The Fourier series of a function can be expressed in terms of either sine or cosine components, depending on the symmetry of the function. Let's compute the sine Fourier series and cosine Fourier series for $f(x) = x$ in the interval $0 < x < \pi$.
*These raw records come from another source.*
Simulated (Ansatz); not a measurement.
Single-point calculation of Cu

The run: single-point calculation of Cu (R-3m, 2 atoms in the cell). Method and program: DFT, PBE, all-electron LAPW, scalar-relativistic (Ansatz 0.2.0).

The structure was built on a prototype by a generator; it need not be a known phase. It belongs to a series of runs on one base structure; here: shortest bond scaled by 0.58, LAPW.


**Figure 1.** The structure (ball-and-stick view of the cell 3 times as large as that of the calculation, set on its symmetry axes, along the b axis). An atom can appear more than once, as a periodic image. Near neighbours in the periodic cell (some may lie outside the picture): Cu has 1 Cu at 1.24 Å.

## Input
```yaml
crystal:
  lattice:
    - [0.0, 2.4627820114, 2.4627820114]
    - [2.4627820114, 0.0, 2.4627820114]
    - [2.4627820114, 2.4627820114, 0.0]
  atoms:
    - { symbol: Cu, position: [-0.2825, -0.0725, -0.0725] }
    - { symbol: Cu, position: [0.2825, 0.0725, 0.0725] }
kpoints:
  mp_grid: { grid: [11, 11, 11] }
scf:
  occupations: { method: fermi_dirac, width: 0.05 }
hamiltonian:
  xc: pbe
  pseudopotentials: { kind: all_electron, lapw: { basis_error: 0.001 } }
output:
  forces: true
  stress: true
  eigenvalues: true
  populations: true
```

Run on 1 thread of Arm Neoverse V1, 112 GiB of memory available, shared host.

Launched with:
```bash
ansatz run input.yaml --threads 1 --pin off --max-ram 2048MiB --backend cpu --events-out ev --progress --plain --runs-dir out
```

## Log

1. Sine Fourier Series of $f(x) = x$

Since $f(x) = x$ is an odd function with respect to $x = \pi/2$ in the interval $0 < x < \pi$, we can express it as a sine series. The sine Fourier series is given by:

$f(x) = \sum_{n=1}^{\infty} b_n \sin(nx)$

where the coefficients $b_n$ are computed as:

$b_n = \frac{2}{\pi} \int_0^{\pi} x \sin(nx) \, dx$

Let's calculate $b_n$:

1. Use integration by parts: $I = \int_0^{\pi} x \sin(nx) \, dx$

   Let $u = x$ and $dv = \sin(nx) \, dx$, so that $du = dx$ and $v = -\frac{1}{n} \cos(nx)$.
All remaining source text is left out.